2.D Refugee-Sponsor Relationship
D.2 What intervention can mitigate risks of sponsorship breakdown?
(i) What steps should the state, sponsoring group, refugees, and potentially other actors consider taking to reduce the likelihood of a sponsorship dispute and breakdown?
How Canada Does It
Sponsorship breakdown is rare in Canada. Key practices Canada employs to maintain low levels of sponsorship breakdown include: requiring sponsors to submit detailed Settlement Plans as part of the sponsorship application; Sponsorship Agreement Holder (SAH) review of and supervision over the implementation of their Constituent Groups’ (CGs) Settlement Plans; sponsor training and advice on their responsibilities; overseas training for refugees to help manage expectations; and dispute resolution mechanisms.

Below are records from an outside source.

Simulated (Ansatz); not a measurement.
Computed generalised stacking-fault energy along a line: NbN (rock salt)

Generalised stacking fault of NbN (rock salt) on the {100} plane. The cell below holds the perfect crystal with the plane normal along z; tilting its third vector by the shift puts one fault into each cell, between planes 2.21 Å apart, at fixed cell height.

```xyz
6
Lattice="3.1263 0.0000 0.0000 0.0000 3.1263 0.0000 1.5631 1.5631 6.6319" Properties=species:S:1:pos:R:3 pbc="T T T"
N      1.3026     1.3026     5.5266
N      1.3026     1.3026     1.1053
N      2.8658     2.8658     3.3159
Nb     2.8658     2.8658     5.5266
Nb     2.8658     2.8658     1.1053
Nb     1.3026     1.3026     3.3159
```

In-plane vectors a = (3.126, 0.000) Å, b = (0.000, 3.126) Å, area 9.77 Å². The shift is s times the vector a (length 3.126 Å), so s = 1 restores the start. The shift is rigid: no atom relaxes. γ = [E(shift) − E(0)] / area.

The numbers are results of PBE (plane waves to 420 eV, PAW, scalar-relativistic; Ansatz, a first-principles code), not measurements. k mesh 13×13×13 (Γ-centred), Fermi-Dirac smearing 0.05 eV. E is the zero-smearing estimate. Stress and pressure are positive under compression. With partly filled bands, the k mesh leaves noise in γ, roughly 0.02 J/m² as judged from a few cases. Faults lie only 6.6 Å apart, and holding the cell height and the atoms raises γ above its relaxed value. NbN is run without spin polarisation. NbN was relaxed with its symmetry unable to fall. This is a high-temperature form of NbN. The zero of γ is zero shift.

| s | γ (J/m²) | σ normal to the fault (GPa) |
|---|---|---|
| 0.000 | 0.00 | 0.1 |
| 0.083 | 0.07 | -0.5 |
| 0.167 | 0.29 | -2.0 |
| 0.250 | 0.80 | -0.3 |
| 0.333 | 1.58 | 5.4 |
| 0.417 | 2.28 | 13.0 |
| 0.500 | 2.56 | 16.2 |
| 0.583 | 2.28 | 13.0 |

In the Canadian context, sponsorship breakdown is rare. The following are key practices Canada employs that help to maintain low levels of sponsorship breakdown.
Assessing the sponsors’ eligibility and capacity to sponsor at the initial processing stage helps reduce the likelihood of sponsorship dispute and breakdown. Sponsors must submit detailed financial information and Settlement Plans as part of their application to sponsor refugees (see 2.B.3 and 2.B.4).
Similarly, SAHs may revisit the Settlement Plan with CGs and co-sponsors shortly before the refugees arrive in Canada, and/or shortly after the refugees arrive, together with the refugees. This is especially important if the sponsorship application processing time has taken several months or years, as the CG’s composition may have changed from the time the application was initially submitted. Post-arrival, SAHs may also visit the sponsored refugees’ homes to observe whether their living conditions are suitable and appropriate.
Sponsors should ensure they are adequately informed about their roles and responsibilities towards the sponsored refugees. Sponsors may inform themselves through training sessions offered by the Refugee Sponsorship Training Program, learning from other sponsors’ experiences, advanced planning and communication with any co-sponsors, communicating with the refugees prior to arrival (see 2.A.5), and ensuring adequate funds are available to support the refugees that reflect the actual costs of living in the community of resettlement. Sponsors should be aware of and minimize as much as possible the power imbalance inherent in the sponsor-refugee relationship. Sponsors should communicate their responsibilities clearly to refugees and manage expectations regarding the scope of their support.
Refugees should make efforts to learn as much as possible about life in Canada before arriving, for instance, by attending the International Organization for Migration’s Canadian Orientation Abroad pre-departure orientation and communicating regularly with their sponsors (see 2.A.3 and 2.A.5). This will help them manage their expectations and to understand the roles the sponsors will play in their resettlement.
Post-arrival, sponsors and refugees may also reach out to a number of organizations to help them resolve disputes. If the sponsoring group is a CG of a SAH, the CG may contact the SAH for assistance in mediating a dispute. SAHs may also reach out to the national SAH Association for further support. All sponsors may contact the Canadian Council for Refugees, local settlement agencies, as well as the Refugee Sponsorship Training Program, as they employ experts on refugee resettlement and private sponsorship who can provide information, resources, and services, as well as help to mediate and resolve disputes among sponsors or between sponsors and refugees. If these organizations sense a possible unresolvable dispute, they should contact the local immigration office to trigger sponsorship dispute and breakdown procedures.